Review Summary: A textbook case of misanthropy gone wrong.
Bret Michaels. Nowadays we know him as the charisma-less star of one of the dumbest reality shows ever, as well as an amateur “actor” in highly questionable “art” movies. However, there was a time when he was known to all and sundry as merely the lead singer for Poison, one of the most successful second-tier bands of the glam universe. Putting out two seminal albums in the eighties, the band then spent the rest of their career struggling to recapture their flame, all while getting lost in Michaels’ countrified experiments. Their albums decreased steadily in quality, and the group eventually decided to break up. Michaels, however, would not give up that easily, and continued to milk his five minutes of fame by any means necessary.
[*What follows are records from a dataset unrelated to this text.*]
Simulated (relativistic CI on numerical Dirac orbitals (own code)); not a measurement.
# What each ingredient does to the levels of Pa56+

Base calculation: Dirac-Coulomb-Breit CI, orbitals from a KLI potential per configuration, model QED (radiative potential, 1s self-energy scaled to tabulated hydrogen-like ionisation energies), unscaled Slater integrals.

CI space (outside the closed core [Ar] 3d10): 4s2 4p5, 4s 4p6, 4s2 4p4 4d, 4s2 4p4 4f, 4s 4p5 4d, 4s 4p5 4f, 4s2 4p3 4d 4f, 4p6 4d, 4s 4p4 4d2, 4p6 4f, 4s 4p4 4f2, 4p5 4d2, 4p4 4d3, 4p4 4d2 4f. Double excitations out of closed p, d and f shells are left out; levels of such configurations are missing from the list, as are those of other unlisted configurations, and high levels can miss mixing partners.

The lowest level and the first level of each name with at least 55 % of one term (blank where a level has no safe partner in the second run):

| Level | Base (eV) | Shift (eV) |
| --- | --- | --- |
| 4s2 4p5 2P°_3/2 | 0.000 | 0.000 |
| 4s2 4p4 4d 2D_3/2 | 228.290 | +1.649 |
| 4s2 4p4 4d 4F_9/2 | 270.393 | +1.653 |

One such means was, believe it or not, a movie. No, not the Pam Anderson sextape we were talking about before. An honest-to-God Hollywood movie, which Bret financed, wrote, directed and starred in. And, of course, this little misanthropic project would not be complete without Michaels writing the soundtrack, as well. Hence, the record we are analyzing today, which ended up being far more than a crummy soundtrack to a crummy movie, instead becoming something of a landmark in Poison’s history. Not only because it launched Michaels’ pathetic solo career, but also because it cause the rift between the lead singer and guitarist C.C.DeVille to mend, eventually leading to the resurgence of Poison. However, sadly, its merits pretty much end there.
To put it bluntly, this is terrible. If anything, it should teach Michaels that sometimes trying to do everything yourself is not the best course to take. The songwriting’s poor, the production is
very poor (the whole thing sounds like an unfinished demo) and the rhythm section sounds like it was programmed with ten-cent software. Plus, even when a good song tries to surface, the misplaced attempts at modernity completely kill it, making this album virtually worthless.
And the worst part is, early on, it doesn’t look like it’s going to be that way. Opener
Party Rock Band is a decent song, with clever and chuckle-worthy self-referential lyrics (
”in 1986, fans pulled at my hair/now it’s 1996 and there is none there/girls used to talk dirty to me/but now it just hurts when I pee”). Even if musically it’s not all that good (someone should tell Michaels and DeVille that ‘Poison meets Green Day’ is not something people are calling for) this song gets by on its tongue-and-cheek nature, and actually promises a better album than
A Letter From Death Row ends up being. The following two songs, while dull, are also not terrible, with the second being a country-rock anthem the kind
Flesh And Blood had in droves and the third a stereotypical power-ballad.
By this point, we are bored, but not appalled. Sadly, it is not to last. As soon as
I’d Die For You rolls around, we realize the crap is about to hit the propeller pretty darn soon. And sure enough, it does. Terrible attempts at modernizing the hard-rock sound begin to pop up, and the album suffers in consequence. Rock bottom is hit on
Little Willy, which sadly has nothing to do with the competent Poison cover; instead, it’s a laughable collaboration with a tenth-tier r’n’b/rap “artist”, which makes
Power To The People sound like a masterpiece in comparison. And while there is never anything as bad as that again, the following songs range from boring to flat-out poor, containing very few moments of interest for the listener. A good song pops up exactly once, in the form of the title track, a decent stomp with another good set of lyrics; at the very end, there is another sketch of a good idea,
Steel Bar Blues, but it’s over far too quickly, leaving a sense of frustrating incompletion. Everything else is absolutely worthless, and should constitute grounds for Michaels to deny this little episode ever existed.
Unfortunately, the lead singer isn’t doing that, and continues to resurface these songs in his various compilations; you, however, should do the right thing and pretend this whole debacle is nothing but a joke someone made in their bedroom to denigrate Michaels’ name. That still won’t make it good, but at least it will make it funny. Kindly avoid.